EU to escalate legal action against UK over Northern Ireland
Britain is set to be handed a final warning from the European Union to meet its commitments under the Northern Ireland Protocol as the two sides struggle to work out their post-Brexit relationship.
The European Commission, the EU’s executive arm, plans to file a so-called reasoned opinion on what it says are the UK’s breaches of the protocol by the end of the month, according to two officials with knowledge of the process. If the UK government refuses to back down, the commission could then refer the case to the EU’s Court of Justice in Luxembourg.
A spokesperson for the commission declined to comment.
The dispute is escalating after David Frost, the British minister for EU affairs, on Wednesday demanded that the bloc renegotiate the protocol. UK Prime Minister Boris Johnson and European Commission President Ursula von der Leyen spoke on Thursday but both sides are sticking to their positions. Johnson made the case that the situation “was unsustainable” while Von der Leyen tweeted that EU won’t renegotiate but will be “creative and flexible.”
Under the terms of the deal on Northern Ireland, some goods shipped there from Britain face customs checks and procedures as if they are crossing into the EU. The UK says this is causing “significant disruption” to trade between the Northern Ireland and the rest of the U.K.
Frost, who helped to draft the protocol as Britain’s chief Brexit negotiator, said it is creating instability in the province and also asked the EU to suspend all legal action over the protocol. The fact that the EU is poised to escalate the legal battle suggests that request has been dismissed out of hand.

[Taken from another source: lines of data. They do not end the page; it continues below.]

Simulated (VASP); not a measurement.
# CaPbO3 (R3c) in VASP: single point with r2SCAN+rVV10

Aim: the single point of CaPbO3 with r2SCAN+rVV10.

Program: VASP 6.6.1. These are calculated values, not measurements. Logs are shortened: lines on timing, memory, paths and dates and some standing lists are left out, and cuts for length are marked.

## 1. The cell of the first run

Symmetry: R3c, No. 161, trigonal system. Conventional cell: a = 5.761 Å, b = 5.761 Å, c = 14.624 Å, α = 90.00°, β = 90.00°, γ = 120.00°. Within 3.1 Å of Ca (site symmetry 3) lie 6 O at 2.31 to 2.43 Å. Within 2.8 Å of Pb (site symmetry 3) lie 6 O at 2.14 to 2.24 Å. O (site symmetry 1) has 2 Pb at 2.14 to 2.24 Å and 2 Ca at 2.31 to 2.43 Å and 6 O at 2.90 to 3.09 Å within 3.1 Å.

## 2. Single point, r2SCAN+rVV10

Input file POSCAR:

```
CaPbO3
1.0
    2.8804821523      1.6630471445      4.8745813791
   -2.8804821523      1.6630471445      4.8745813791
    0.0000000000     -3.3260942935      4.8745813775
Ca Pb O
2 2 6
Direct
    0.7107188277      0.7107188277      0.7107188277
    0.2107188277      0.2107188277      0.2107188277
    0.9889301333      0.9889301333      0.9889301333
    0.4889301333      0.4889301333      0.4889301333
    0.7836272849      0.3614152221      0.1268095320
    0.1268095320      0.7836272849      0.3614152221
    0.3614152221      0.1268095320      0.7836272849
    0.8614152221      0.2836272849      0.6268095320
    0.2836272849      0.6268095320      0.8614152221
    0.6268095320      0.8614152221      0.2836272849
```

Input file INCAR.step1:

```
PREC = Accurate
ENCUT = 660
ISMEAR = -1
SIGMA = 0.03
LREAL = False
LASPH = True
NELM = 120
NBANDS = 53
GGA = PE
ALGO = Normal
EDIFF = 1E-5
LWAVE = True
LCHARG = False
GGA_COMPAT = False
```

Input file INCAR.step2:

Johnson opted for those arrangements so that the rest of the UK would have the freedom to diverge from EU market rules after leaving the bloc. Both sides agreed early on in the Brexit process that the alternative, border checks between Northern Ireland and the Irish Republic, would risk jeopardising the 1998 peace settlement that ended decades of sectarian violence.
Irish sea border
Johnson’s predecessor Theresa May had argued that creating such a separation between two parts of the UK was something that no British leader could countenance. Politicians in Northern Ireland and London have since complained that the effective trade border in the Irish Sea threatens the territorial integrity of the U.K. and has led to a reduction in trade flows to the region.
The EU has long insisted that the protocol must be implemented as originally designed, in order to protect its single market and prevent Northern Ireland being used as a back door for smuggling into the 27-nation bloc. In March, the EU began legal action against the UK after Britain unilaterally delayed enforcing part of the agreement.
The EU has since agreed to a grace period that allows British suppliers to continue shipping sausages and chilled meats into Northern Ireland until the end of September. After, such trade could be banned because the EU doesn’t allow such products into its single market for health and safety reasons.
If there is no resolution, Frost raised the possibility of triggering Article 16 of the protocol, which allows either side to suspend elements of the agreement if it is causing serious problems. The EU would then have to right to take measures of its own in response.